How 10 times more pixels make an image sharper How 10 times more pixels make an image sharper
Photo: The pictures a typical digital camera takes are least 10 times more detailed than those on a typical, old-style, SDTV. Compare the left picture with the picture on the right, which is 10 times fuzzier, to get an idea how much difference 10 times more detail can make.

More pixels

Why can't TV be more like a digital camera? It can be! In fact, it already is. The computer screen you're looking at now most probably has a resolution of something like 1024 x 768 (technically known as XGA) or 1280 x 1024 (SXGA), both of which give a level of detail similar to what you'd get on a one megapixel digital camera. (Older computers only managed about 800 x 600 or even 640 x 480, which wasn't much better than a standard analog TV. At those low resolutions, when you're sitting only a couple of feet from the screen, individual pixels stare out at you like bricks in a wall!)

In HDTV, the resolution is typically 1920 x 1080 or 1280 x 720, which is similar to what you get with a computer monitor. Multiply up the numbers and you can see that, compared to a 704 x 480 SDTV screen, you get roughly six times more pixels in a 1920 x 1080 screen and roughly three times more in a 1280 x 720 screen. Either way, you're getting a much more detailed picture.

How HDTV pictures are better than SDTV How HDTV pictures are better than SDTV
Photo: HDTV (left) gives about six times more pixels than SDTV (right). Note that we're not showing the correct HDTV or SDTV aspect ratios here; we'll come to that in a moment.

Less fuzzy

More pixels means you can show an HDTV picture on a much larger screen without it looking fuzzy. This has always been a problem with SDTV: it looks fine on tiny sets but, the bigger you make your screen, the more area each pixel in the signal has to cover so the fuzzier it looks. It's a source of great irritation to TV sales people that state-of-the-art LCD TVs in their stores often look as though they have fuzzy pictures, even though they have screens capable of showing pin-sharp images. The reason is simply that the SDTV signal they're usually displaying is far too crude to take advantage of a modern set's capabilities. To make a crude 704 x 480 picture display on a 1920 x 1080 screen, you have to scale it up by a process called interpolation so that each picture in the signal occupies about four pixels on the screen. Or, to put it another way, your TV is showing only a quarter of the detail that it can. Unlike SDTV, HDTV takes full advantage of big, high-resolution screens.

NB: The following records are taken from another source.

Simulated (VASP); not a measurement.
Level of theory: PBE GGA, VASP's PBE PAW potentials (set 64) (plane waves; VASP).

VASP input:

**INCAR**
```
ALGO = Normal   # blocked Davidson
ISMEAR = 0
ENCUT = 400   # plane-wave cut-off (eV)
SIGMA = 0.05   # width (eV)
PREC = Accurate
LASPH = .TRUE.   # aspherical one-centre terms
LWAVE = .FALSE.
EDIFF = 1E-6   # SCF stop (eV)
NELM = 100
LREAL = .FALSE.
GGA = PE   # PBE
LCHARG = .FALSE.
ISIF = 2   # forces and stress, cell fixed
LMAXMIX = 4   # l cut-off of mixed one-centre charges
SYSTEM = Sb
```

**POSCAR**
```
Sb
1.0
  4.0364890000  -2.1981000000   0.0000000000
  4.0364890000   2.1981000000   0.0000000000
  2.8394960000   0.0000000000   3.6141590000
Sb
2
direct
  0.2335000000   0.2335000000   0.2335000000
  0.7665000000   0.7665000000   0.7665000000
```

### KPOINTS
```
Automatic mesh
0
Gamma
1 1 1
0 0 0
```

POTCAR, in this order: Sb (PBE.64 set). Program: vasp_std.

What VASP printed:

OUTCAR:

How interpolation makes pictures fuzzier How interpolation makes pictures fuzzier
Photo: If you start with a small, sharp TV image and try to scale it up so it works on a bigger screen, you end up with a much fuzzier image. That's because each pixel in the small image has to be copied several times over ("interpolated") to cover a larger area. In other words, you can't invent detail that isn't there.

Wider screen

There's another big difference between SDTV and HDTV. If you look at new televisions in a store, you can see straight away that the screens are much more rectangular than old-style TVs. You can see that in the numbers as well. An old TV with a 704 x 480 picture has a screen about 1.5 times wider than it is tall (just divide 704 by 480). But for a new HDTV with a 1920 x 1080 screen, the ratio works out at 1.78 (or 16:9), which is much more like a movie screen. That's no accident: the 16:9 ratio was chosen specifically so people could watch movies properly on their TVs. (If you try to watch a widescreen movie on an SDTV screen, you either get part of the picture sliced off as it's zoomed in to fill your squarer screen or you have to suffer a smaller picture with black bars at the top and bottom to preserve the wider picture—like watching a movie through a letterbox.) The relationship between the width and the depth of a TV picture is called the aspect ratio; in short, HDTV has a bigger aspect ratio than SDTV.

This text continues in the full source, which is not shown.